Only good java allowed
Without hyperbole, bad coffee is just plain wrong. We’ve returned from close to a month of access to our personal espresso world. Conclusion: in a proper universe, only good java would be allowed.
We began, years ago, as the people with a Melitta plastic filter holder and a bag of cheap ground from the local grocery. With the paper filters in the wrong size, of course. Add water that wasn’t particularly hot, and you can see where we ended up. Bad joe.
We next bundled a Bodum. One cup at a time, with hotter water, and the liquid was close to acceptable, particularly the one time we paid for better quality ground beans instead of the vacuum-sealed bricks that should be relegated to foundations. Far underground. Away from humans. But, I promised to avoid hyperbole.
Between two summers, the family splurged and equipped our kitchen with a proper espresso machine. Mr. Saeco, you make good coffee. The machine replaced our drip maker, the unused bottle of instant coffee not coffee, the Kitkat bars, the cappuchino flavoured icecream. Real coffee, especially after we found what kind of bean we preferred (Costa Rica Tarrazu) at Tatum in the old city. Ground one notch less fine than espresso. In kilogram quantities. Not picky, just clear in what works.
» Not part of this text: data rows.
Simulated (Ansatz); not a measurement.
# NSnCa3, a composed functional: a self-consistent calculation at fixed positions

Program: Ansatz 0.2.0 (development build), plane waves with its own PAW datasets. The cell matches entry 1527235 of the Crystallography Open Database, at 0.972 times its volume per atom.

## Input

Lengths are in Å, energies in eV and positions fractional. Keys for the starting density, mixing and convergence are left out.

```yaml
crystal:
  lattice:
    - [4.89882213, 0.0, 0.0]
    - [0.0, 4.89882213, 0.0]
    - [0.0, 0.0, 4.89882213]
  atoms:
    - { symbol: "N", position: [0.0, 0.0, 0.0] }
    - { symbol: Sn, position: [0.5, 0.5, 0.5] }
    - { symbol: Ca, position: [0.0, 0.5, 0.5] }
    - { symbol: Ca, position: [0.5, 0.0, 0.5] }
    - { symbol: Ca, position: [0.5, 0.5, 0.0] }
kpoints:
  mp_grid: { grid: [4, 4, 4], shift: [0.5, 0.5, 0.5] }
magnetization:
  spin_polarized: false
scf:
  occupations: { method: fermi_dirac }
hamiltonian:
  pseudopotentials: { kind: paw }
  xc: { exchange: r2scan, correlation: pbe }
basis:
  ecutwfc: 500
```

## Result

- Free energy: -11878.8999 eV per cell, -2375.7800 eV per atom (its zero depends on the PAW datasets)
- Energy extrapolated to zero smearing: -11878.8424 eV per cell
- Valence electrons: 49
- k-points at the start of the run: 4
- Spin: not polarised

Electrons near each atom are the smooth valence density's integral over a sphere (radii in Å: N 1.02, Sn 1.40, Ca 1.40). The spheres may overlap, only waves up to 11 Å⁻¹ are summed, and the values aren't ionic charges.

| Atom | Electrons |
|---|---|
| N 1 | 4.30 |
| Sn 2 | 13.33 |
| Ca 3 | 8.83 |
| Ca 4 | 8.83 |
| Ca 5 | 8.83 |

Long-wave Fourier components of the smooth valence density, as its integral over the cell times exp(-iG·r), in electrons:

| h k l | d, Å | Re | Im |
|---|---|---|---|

The return to camping was aided when we found a pair of “push-cups” at the scouting supply store, and agreed to use good beans. This summer, we fell short; another brick in the wall. By the end of three weeks, we actively sought out Timmy’s, even though it required a car ride to another part of the province.
That’s all over now. We have used up the last of the camping supply (as ballast in the green dumpster) and brought a new bag of ground up from the freezer. Equilibrium has been restored to the universe.